New York Ironman Triathletes Wait to See If Sewage Cancels Swim
Charles MacIntosh, a managing director at Sterne, Agee & Leach Inc., swam 29 miles last week in preparation for the inaugural New York City Ironman triathlon. Now he and 2,499 other participants may not get to swim in the Hudson River tomorrow due to a broken sewer line.
Organizers for the 140.6-mile (226-kilometer) race, which combines swimming, cycling and running, said the swim portion may have to be canceled after an overnight discharge of several million gallons of chlorinated raw sewage into the river that separates New York and New Jersey.
As experts analyze the water quality and direction of the current in the Hudson, MacIntosh and other competitors are left waiting to learn if they should leave their wetsuits behind. Ironman spokeswoman Jessica Weidensall said a decision on whether the swim is held would be made this afternoon.
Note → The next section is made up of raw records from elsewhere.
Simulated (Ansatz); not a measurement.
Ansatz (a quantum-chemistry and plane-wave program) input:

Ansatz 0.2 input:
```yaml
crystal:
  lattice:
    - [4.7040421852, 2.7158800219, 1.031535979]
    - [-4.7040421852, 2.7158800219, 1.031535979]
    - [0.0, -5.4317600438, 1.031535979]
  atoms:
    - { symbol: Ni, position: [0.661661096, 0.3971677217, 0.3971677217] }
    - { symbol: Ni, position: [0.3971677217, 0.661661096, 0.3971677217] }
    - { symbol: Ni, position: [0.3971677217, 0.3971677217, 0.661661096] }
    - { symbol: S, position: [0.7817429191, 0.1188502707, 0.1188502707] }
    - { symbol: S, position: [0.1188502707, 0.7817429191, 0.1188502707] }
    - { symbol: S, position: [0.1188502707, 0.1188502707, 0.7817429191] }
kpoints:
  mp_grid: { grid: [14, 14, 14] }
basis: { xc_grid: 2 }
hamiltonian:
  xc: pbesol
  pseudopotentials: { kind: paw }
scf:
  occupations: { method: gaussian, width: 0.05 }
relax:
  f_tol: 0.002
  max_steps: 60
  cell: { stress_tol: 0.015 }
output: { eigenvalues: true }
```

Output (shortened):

“In my mind and probably most people in the race, if there’s no swim, some of the personal satisfaction of doing an Ironman is gone,” said the 34-year-old MacIntosh, who was part of a relay team that swam around the island of Manhattan last week. “It’s just a long bike and a marathon. It’s still a lot of work, but you’re not a true Ironman.”
MacIntosh has competed in more than 100 triathlons since 1997 and said maybe five of those had the swim canceled because of bad weather. In those cases, he said, organizers have added an additional run and made it a run-bike-run duathlon, or sent the bikers off in a time-trial format before the run.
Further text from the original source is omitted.